Kevin Pelton of StormBasketball.com noted in his preview of tonight's game that each of the Seattle Storm's nine wins over the Phoenix Mercury since 2009 have been different.
In keeping with that pattern, tonight's 85-70 win at KeyArena was a game full of anomalies, both good and bad.
Storm reserve guard Katie Smith led the Storm with a season-high 26 points, including 5-for-7 shooting from beyond the arc. Center Lauren Jackson finished with only four points and didn't score until halfway through the fourth quarter, a testament to the Mercury actually playing rather good interior defense throughout the game.
"It was the same game plan as when she was playing early on in the season," said Mercury forward Candice Dupree, referring to the season opener in which Jackson recorded 15 points and seven rebounds. "We were trying to contain Sue (Bird) a little more and Katie. Obviously Katie didn't work so well. She's a great shooter and a great player in the league."
Mercury guard Diana Taurasi's season-high 36 points were the most by a Storm opponent this season, surpassing her own 31 on June 4. But adding to the strange flow of this game, she only scored eight points in the second half after scoring 28 in the first half and 20 in the second quarter alone.

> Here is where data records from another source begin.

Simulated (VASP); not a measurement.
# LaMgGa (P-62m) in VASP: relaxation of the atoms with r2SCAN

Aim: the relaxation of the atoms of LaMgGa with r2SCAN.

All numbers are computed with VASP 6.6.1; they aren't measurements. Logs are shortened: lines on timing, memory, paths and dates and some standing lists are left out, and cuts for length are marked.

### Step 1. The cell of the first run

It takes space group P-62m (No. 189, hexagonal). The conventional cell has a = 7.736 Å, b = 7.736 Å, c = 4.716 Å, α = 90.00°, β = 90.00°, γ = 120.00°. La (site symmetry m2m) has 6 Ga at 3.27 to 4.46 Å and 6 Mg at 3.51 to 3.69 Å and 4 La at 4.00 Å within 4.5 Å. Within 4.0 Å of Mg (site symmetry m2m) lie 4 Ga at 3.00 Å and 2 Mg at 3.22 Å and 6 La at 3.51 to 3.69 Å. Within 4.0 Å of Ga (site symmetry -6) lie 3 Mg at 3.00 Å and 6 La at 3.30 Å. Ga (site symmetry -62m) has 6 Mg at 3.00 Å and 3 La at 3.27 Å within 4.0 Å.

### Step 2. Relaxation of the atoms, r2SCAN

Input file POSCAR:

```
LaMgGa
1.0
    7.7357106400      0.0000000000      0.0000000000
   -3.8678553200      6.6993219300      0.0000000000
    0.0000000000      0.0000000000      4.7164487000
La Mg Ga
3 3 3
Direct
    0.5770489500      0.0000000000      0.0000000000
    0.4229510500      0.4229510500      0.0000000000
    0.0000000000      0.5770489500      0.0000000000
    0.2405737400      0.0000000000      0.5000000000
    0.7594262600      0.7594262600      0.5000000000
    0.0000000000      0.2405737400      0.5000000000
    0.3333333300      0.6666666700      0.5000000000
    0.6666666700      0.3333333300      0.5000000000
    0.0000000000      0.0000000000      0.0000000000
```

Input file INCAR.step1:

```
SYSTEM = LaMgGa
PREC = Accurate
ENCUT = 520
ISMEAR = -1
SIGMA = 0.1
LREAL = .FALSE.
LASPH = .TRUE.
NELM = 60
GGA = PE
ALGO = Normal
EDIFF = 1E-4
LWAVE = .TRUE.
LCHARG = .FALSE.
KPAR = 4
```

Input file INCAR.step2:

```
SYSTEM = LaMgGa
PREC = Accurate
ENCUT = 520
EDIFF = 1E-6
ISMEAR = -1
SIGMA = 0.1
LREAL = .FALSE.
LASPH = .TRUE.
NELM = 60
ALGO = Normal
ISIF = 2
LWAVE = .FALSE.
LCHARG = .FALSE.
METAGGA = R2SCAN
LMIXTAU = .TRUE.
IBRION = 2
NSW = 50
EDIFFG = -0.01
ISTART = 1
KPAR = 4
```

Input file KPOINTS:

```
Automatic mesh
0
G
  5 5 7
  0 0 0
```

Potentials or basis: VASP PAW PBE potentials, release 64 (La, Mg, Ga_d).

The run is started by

Stopping Taurasi in the second half proved to be the key - nobody else on the league's highest-scoring team really picked up the slack as the Mercury only shot 7-for-29 in the second half.
"We didn't try to do anything differently, I just thought we played a little bit passive with her," said Storm coach Brian Agler of how they responded to Taurasi's hot first half shooting. "We gave her too much space. We changed a few things up at halftime, but nothing that should have bothered her a whole lot. We just gave her a different look. I was disappointed at halftime because I thought we gave her too much space to work."
But what's ultimately most surprising about this game is that the Storm managed to win a 3-point shootout with the Mercury with Jackson being a non-factor on the offensive end for most of the game.
With 13 three-pointers, the Storm tied a franchise record for most in a regulation game. Their 54.2 percent accuracy was also a season high. Meanwhile, the Mercury finished with tied with season-low 70 points after scoring 41 in the firt half.
And although it's surprising that a team that has steadily had to creep out of the league's 3-point shooting cellar won a game that featured 47 long-range attempts against the league's highest scoring team, it's also a sign of encouragement: they managed to weather a superstar performance from one of the league's best scorers while Smith stepped up after the majority of their starters struggled.
"I decided to not necessarily settle for jumpers as much, but just attack the hole a little bit and get in there and finish," said Smith of her season-high performance. "It's more of a mindset. It's not settling and trying to make them work. Other teams try to make us work on defense by attacking and trying to get us on our heels so we have to do the same thing."
Of course tempering that encouragement is the reality that the chances of the Storm winning another game in quite this fashion is unlikely when they meet the Mercury again in the playoffs, but the unpredictability of these matchups is part of what makes them so exciting.
"It kind of mentally tricks you a little bit because you know every little thing they like to do," Taurasi said about the familiarity between the two teams. "They know what we like to do. Most of these games have come down to the last two or three minutes. We have to find a way to get stops and good offensive possessions at the end."
Most importantly, the win clinched second place in the Western Conference and home court advantage in their first round meeting with the Mercury next week. Yet in addition to clinching second place, home court advantage in the first round of the WNBA playoffs, and winning the regular season series 3-1, the Storm also became only the second team in WNBA history to reach 20 wins for in four consecutive seasons (the Los Angeles Sparks hold the record, making the playoffs from 1998-2004).
A large part of that ability to continue reaching the 20-win plateau - even in seasons where Jackson hasn't been a full health - is the home crowd that cheered them on tonight. The reward for the team this season is an opportunity to use that to their advantage in the first round.
"This crowd and these Seattle fans love women's basketball," Smith said. "They love the players that are here, but they follow everyone. It's an honor to do it front of them because they really appreciate what we do and how hard we do it. It means a lot."